Address the feedback
Review the AI's feedback. Fix genuine issues, dismiss false positives, and note patterns to improve. The AI catches things you missed because you're too close to the code.
Commit with confidence
After addressing review feedback, commit knowing your code has been reviewed for common issues, security concerns, and quality patterns.
Effective Review Prompts
General Quality Review
'Review my staged changes. Check for: bugs, edge cases, error handling, naming clarity, and code duplication. Suggest improvements.'
Security Review
'Review these changes for security issues: SQL injection, XSS, CSRF, exposed secrets, insecure data handling. Flag anything concerning.'
Architecture Review
'Review whether these changes follow good separation of concerns. Is business logic separated from presentation? Are there any tight couplings that should be loosened?'
Test Coverage Review
'Review the test coverage for these changes. What edge cases are untested? What error scenarios are missing? Suggest additional tests.'
Building the Review Habit
The hardest part of solo code review is making it a habit. Here's what works:
Make it automatic. Add a pre-commit hook or CI step that prompts for review before merging. When review is part of the pipeline, you can't skip it.
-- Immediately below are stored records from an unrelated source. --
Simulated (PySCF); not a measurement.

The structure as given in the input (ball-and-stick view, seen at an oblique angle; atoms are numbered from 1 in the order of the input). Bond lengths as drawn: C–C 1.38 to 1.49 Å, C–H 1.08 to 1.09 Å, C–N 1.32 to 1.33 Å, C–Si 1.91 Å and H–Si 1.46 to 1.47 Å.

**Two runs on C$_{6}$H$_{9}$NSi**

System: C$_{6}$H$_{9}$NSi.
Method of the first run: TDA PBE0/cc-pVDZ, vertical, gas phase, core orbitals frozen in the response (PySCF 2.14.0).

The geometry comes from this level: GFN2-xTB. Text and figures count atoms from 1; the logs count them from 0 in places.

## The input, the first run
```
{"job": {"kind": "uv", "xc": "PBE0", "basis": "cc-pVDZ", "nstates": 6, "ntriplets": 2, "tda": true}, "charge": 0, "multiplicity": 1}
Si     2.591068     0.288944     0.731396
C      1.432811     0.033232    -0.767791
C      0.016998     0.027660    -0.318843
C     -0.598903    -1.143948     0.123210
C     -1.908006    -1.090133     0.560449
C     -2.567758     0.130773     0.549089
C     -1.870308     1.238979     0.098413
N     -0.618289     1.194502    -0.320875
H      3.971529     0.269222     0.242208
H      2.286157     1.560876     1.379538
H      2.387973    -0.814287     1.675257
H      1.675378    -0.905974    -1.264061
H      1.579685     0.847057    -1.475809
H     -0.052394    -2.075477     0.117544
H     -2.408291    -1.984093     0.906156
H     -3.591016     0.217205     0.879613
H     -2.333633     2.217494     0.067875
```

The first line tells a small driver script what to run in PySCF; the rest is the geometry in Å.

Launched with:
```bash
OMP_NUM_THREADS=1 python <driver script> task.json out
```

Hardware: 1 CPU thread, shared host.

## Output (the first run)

Keep it fast. A focused AI review takes 2-3 minutes. If it takes longer, you're reviewing too much at once. Commit smaller changes more frequently.
Track what it catches. Keep a mental (or written) log of real bugs the AI reviewer catches. This builds motivation — each caught bug is a production incident prevented.
Don't review everything equally. Critical paths (authentication, payments, data handling) get thorough security + quality reviews. Trivial changes get a quick quality scan.